Fossil of piranha-like fish discovered in southern Germany
WASHINGTON: Scientists on Thursday claimed to have unearthed in southern Germany the fossil of a fish that, with its mouth full of razor-sharp teeth, strongly resembled today’s piranhas, the stars of more than their fair share of Hollywood horror films.
The fish lived during the Jurassic Period 152 million years ago. Named Piranhamesodon pinnatomus, it is the earliest known example of a bony fish – as opposed to cartilaginous fish like sharks – able to slice flesh rather than simply swallowing prey, enabling it to attack victims larger than itself as piranhas can.Piranhamesodon, about 3-1/2 inches (9 cm) long, lived in the sponge and coral reefs of the Solnhofen archipelago, a shallow tropical sea in what is now Bavaria. Piranhas are freshwater fish that inhabit rivers and lakes in South America.
Piranhamesodon was small, but its mouth was worthy of a scary movie. It boasted long, pointed, dagger-like teeth along the outer edge of its upper jaw and at the front of its lower jaw. It also had triangular teeth with serrated cutting edges on the side of its lower jaw.

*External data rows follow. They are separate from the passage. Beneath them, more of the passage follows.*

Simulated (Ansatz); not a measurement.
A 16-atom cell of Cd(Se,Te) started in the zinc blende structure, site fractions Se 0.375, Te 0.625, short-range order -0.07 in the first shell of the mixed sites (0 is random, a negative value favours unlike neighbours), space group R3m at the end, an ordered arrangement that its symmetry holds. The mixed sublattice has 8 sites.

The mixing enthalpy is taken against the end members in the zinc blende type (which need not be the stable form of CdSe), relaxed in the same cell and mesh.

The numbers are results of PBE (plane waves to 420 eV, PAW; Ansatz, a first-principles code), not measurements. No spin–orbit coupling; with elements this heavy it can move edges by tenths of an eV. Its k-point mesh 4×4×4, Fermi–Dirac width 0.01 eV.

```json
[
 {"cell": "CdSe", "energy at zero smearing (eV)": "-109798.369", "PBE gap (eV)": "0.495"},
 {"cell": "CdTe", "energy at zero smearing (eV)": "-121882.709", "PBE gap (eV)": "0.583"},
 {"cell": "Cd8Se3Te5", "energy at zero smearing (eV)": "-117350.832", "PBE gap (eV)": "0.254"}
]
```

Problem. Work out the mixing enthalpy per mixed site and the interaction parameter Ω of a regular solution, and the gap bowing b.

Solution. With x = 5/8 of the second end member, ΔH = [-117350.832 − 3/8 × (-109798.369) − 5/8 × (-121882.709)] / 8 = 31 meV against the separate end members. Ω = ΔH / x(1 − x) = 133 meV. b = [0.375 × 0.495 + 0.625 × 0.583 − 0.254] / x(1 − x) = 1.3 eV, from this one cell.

“We were stunned that this fish had teeth which are capable of slicing flesh. It comes from a group of fishes, the pycnodontids, that are famous for their crushing teeth,” said paleontologist Martina Kölbl-Ebert of the Jura-Museum Eichstätt in Germany.
“It is like finding a sheep with a snarl like a wolf,” Kölbl-Ebert added. The fossil came from the same Bavarian limestone deposits as Archaeopteryx, the earliest-known bird.